If the work of investigating the former governor doesn’t feel complete, what’s to be done?
Certainly the Legislature should seek clarity on the constitutional question of impeachment. But it has an unquestioned power that doesn’t require it to wait for the outcome of a potentially lengthy court battle: the power of a legislative body and its various committees to investigate all the questions raised in the various reports that have been done to date. It can, and should, hold public hearings to hear testimony from Mr. Cuomo and his accusers and, even more importantly, all his enablers and the subordinates who did his bidding, willingly or not.

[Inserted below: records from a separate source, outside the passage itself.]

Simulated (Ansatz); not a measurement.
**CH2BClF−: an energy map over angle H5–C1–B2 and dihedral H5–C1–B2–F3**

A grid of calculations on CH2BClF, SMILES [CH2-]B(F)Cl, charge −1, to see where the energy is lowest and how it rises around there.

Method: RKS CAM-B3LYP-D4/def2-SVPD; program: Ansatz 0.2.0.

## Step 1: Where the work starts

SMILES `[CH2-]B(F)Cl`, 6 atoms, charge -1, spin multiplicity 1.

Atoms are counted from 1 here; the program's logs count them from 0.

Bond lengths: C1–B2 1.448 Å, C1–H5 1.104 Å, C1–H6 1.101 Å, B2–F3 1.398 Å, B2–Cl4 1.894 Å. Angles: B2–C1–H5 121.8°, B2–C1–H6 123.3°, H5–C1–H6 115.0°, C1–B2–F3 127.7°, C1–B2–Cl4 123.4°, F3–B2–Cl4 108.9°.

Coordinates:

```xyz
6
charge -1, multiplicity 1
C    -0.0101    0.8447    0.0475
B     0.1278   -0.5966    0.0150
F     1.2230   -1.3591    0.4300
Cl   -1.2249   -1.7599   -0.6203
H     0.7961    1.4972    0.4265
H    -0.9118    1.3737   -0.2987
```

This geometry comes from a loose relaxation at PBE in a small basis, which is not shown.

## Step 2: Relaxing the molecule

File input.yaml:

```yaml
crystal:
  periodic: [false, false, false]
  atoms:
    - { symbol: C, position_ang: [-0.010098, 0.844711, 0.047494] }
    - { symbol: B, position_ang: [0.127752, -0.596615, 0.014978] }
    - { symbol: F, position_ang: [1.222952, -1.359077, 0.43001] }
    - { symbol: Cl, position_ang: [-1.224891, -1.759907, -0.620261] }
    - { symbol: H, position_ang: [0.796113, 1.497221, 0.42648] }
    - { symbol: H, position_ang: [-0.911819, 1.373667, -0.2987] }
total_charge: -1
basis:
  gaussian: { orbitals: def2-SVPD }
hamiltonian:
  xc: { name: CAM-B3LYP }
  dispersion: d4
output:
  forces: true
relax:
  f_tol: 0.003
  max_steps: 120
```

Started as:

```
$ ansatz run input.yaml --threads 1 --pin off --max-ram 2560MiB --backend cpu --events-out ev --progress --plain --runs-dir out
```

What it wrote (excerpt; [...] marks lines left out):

There are real questions to be explored here. What safeguards are needed to keep executive power from running out of control, and to keep agencies like the Department of Health from becoming so politicized? What ethics rules need strengthening to keep public employees from being misused for the private benefit of top officials? What gaps might there be in the state’s sexual harassment training, laws and rules? And what about the matters that weren’t investigated yet, like the Cuomo administration’s handling of safety concerns regarding the Gov. Mario M. Cuomo Bridge?
While the Assembly and attorney general’s reports don’t provide closure, they do point a possible way there. Let the truth come out, indeed.
If New York's elected legislators are serious about preventing Cuomo's documented abuses of power from being repeated in the future, they have serious options to pursue them. How serious are they?